Reply 40 of 81, by Scali
wrote:They not only back-ported SSE2 but also the already mentioned quad-pumped FSB and also the multi-core feature (Core 2 Duo) and hyperthreading (Core i, if you still consider that P6 architecture - IMO it is more related to P6 than to Netburst). (Admittedly the dual-core Pentium D is not two integrated cores like the Core Duo, more like the two dual-cores slapped together in the Core 2 Quad.)
AFAIR Netburst was not only limited by the long pipeline, but also by the narrow decoder which was partially compensated by the L1 code cache being a trace cache. As long as code is executed from L1 everything is fine, but when running code residing only in L2 the decoder can be the bottleneck (L2 having very high bandwidth).

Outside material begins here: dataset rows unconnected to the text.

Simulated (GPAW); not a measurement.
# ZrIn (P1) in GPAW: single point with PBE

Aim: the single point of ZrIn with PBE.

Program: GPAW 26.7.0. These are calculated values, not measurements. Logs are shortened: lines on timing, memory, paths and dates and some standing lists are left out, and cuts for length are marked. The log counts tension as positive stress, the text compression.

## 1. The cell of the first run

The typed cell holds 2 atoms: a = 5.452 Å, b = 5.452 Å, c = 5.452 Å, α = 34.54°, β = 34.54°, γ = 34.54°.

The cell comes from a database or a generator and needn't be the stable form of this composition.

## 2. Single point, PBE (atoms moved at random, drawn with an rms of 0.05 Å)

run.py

They did back-port trace cache to the Core-line as well, starting with Nehalem.
The difference is that it is now used only for loops. So they don't rely on trace cache for all execution (which was somewhat of a bottleneck, then again the Pentium 4 had only one decoder, where Core has 3 or 4).
They don't call it trace cache anymore, but it is the same thing, more or less. They have a 'loop stream detector', and when a loop is detected, instructions are cached in uOp form, rather than as x86 opcode bytes. The cache is just a lot smaller, because it only has to store one loop at a time (originally 28 uOps per thread, Skylake does 64 uOps per thread). So it is just a simple uOp instruction queue.